Thus, EOLs are delimiters for lines but not for fields within a line.

The MW docs do a reasonable job of describing this. See "Field and Row 
Delimiters" at the link below.

        http://www.mathworks.com/help/techdoc/ref/textscan.html

>>> IAnyway, if your&  mine colllection of inferred rules apply, I do not 
>>> understand this (7th test of Octave strread.m):
>>> 
>>> octave:23>  a = strread ("a b c, d e, , f", "%s", "delimiter", ",")
>>> a =
>>> {
>>>  [1,1] = a b c
>>>  [2,1] = d e
>>>  [3,1] =
>>>  [4,1] = f
>>> }
>>> (Same goes for ML)
>> 
>> I hadn't considered this before.  I'll have to study the docs again to see 
>> if there is a reference to this. I did try dropping the "delimiter" to see 
>> what happens.
>> 
>> a = textscan ('a b c, d e, , f', '%s');
>> 
>> a{:}
>> 
>> ans =
>> 
>>     'a'
>>     'b'
>>     'c,'
>>     'd'
>>     'e,'
>>     ','
>>     'f'
>> 
>>> because in this example there are spaces ("whitespace") separating e.g., 
>>> 'a' and 'b'.
>>> 
>>> But (ML):
>>>>> a = strread ('1 2 3, 4 5, , 6', '%d', 'delimiter', ',')
>>> a =
>>>     1
>>>     2
>>>     3
>>>     4
>>>     5
>>>     0
>>>     6
>>> 
>>> In the above cases, I get the same results for textscan.
>>> 
>>> So it seems that interpretation&  processing of default whitespace depends 
>>> on the field format specifier as well?
>> 
>> It appears that ML doesn't use the white-space property, as delimiters for 
>> strings, when the "delimiter" property has been specified. I've added 
>> another line to the list (specifically "g" and "j").
>> 
>> a. "Words" or fields (to be interpreted later) are separated by white-space 
>> or delimiters.
>> b. The white-space char set can be adapted by the user with the "whitespace" 
>> keyword. It can even be set to empty.
>> c. White-space is understood to possibly be a vector of white-space chars 
>> that during reading is folded into one char that separates two fields.
>> d. Delimiters are also characters that separate words / fields.  Multiple 
>> delimiters are not folded into a single instance.
>> e. Vectors of white-space and one delimiter are folded into one _delimiter_ 
>> that separates fields.
>> f. A pair of delimiters separated by white-space (or nothing) implies an 
>> empty value.
>> g. If the delimiter property is specified, then white-space is *not* used to 
>> delimit character fields. However, white-space is always used to delimit 
>> numeric fields.
>> h. By default "emptyvalue" is NaN for numeric data types. If the numeric 
>> type doesn't support NaN, the zero is used (int32 for example). For 
>> character fields, an empty value is just an empty string.
>> i. If so desired, multiple consecutive delimiters can be folded into one 
>> delimiter if "MultipleDelimsAsOne" parameter is set to 1.
>> j. EOL char sequences (\n, \r\n, or \r) delimit lines of input. They do not 
>> delimit fields / words and are unaffected by the MultipleDelimsAsOne 
>> parameter. Any fields read beyond an EOL are treated as being empty.
>> 
>> Does this look correct to you?
> 
> Overall, yes, save for i. as mentioned above.
> But as to g., ML seems inconsistent. Spaces in character strings would only 
> be preserved if whitespace is set to "" (empty), according to the ML docs 
> (they even got an example about this).

hmmm ... I think I managed to confuse myself a bit earlier. I tried a simple 
test to confirm my understanding, but just proved my understanding was 
incomplete.

a = textscan ('1, 2, 3', '%s %s %s', 'delimiter', ',', 'whitespace', '');

a{:}

ans = 

    '1'


ans = 

    ' 2'


ans = 

    ' 3'

Notice a{2:3} have leading spaces. If "whitespace" is not defined empty, then 
there is  no white space in a{:}.

a = textscan ('1, 2, 3', '%s %s %s', 'delimiter', ',');

a{:}

ans = 

    '1'


ans = 

    '2'


ans = 

    '3'

These two examples and the one below (we've used before) ...
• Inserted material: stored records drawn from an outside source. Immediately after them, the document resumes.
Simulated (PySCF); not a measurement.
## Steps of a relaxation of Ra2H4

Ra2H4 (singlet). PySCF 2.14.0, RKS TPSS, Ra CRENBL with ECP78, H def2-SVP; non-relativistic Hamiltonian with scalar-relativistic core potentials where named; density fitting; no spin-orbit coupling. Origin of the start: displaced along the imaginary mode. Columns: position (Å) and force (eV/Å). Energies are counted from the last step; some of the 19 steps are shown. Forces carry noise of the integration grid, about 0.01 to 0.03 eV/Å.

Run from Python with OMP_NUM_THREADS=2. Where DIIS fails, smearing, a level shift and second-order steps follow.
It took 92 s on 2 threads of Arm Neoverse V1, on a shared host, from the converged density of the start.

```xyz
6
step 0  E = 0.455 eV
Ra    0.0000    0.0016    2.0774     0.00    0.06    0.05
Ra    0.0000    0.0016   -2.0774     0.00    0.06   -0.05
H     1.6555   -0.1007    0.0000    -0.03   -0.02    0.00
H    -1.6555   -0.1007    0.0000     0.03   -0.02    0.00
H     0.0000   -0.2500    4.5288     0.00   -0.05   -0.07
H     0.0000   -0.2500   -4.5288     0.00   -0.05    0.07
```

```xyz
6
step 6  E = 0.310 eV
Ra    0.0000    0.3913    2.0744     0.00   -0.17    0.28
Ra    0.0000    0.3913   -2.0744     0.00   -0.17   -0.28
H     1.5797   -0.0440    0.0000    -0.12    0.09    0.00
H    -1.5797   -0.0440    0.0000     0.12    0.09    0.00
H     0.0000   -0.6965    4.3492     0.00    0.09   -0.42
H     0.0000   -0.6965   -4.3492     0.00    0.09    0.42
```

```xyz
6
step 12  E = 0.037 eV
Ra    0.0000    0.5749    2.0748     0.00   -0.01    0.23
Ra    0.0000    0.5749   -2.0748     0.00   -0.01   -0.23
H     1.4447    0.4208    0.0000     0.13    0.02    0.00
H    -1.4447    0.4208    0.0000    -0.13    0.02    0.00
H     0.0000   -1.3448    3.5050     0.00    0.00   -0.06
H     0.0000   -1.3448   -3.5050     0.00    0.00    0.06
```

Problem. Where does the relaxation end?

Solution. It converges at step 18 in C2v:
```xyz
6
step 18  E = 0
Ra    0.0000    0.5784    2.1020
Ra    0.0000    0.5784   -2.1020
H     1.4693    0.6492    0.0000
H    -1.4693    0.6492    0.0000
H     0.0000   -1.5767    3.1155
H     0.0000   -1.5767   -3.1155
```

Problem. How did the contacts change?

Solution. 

a = textscan ('a b c, d e, , f', '%s', 'delimiter', ',');
>> a{:}

ans = 

    'a b c'
    'd e'
    ''
    'f'

... imply to me that that when reading character data, when "delimiter" is 
specified, white-space is not used to delimit, and the characters read are 
trimmed of leading and trailing white-space.

> Strict compliance with rule g. might render patching of strread.m much more 
> complicated, as for each individual format specifier we'd have to check the 
> whitespace/delimiters around the field in question, depending on the format 
> specifier's nature.
> This is more easily done in a compiled version that linearly ploughs through 
> the text string, than in current strread.m that works by parsing complete 
> columns one by one.
> I can try to implement rule g. in a quick-and-dirty fashion, perhaps this 
> will solve the actual bug that provoked my renewed interest.
> 
> How much further should we go in fixing current strread (the work horse for 
> textscan and textread), given the end-of-life for strread in ML plus jwe's 
> upcoming compiled textscan version? (if he -or someone else- ever gets time 
> to finish it, of course)
> I'm not in favor of blindly imitating as much as we can of the more obscure, 
> or undocumented, or inconsistent, or corner case behavior of ML.
> I'd prefer clarity and consistency over strict ML compatibility.
> Your suggestion of documenting the Octave behavior that ML didn't document 
> for its own functions is to be applauded.

For the moment, I'm mostly concerned about documenting how textscan should 
work. If you've been able to improve Octave's compatibility, then I recommend 
you put together a changeset. John or someone else may make it obsolete at some 
point, but that is part of the nature of code development ... after all you're 
about to do the same to one of my contributions ;-)

In any event, my latest attempt is below to document how textscan parses fields 
is below.

01) Lines of input are delimited by EOL chars. The EOL character may be
    specified by the parameter "endofline". The default is determined from
    the file ("\n", "\r", or "\r\n").
02) When reading character fields, if no "delimiter" property is defined, then
    the characters contained by the "whitespace" property are used to delimit
    fields. When the "delimiter" property is defined, the defined "whitespace"
    property is ignored for the purpose of delimiting strings. Also, when the
    "delimiter" property is defined all leading and trailing characters
    contained in the "whitespace" property are trimmed from the strings read.
03) Any attempt to read fields beyond an EOL are treated as being empty. For
    numeric data empty values are replaced by the property "emptyvalue".
04) Values for numeric fields are separated by characters contained by the
    "whitespace", or "delimiter", properties.
05) The white-space char set can be adapted by the user with the "whitespace"
    property. It can even be set to empty.
06) A repetitiion of white-space chars is folded into one char.
07) Delimiters are also characters that separate fields.  Multiple
    delimiters are not folded into a single instance.
09) For numeric fields, vectors of white-space, and one delimiter, are folded
    into one _delimiter_ that separates the fields.
09) A pair of delimiters separated by white-space (or nothing) implies an
    empty value.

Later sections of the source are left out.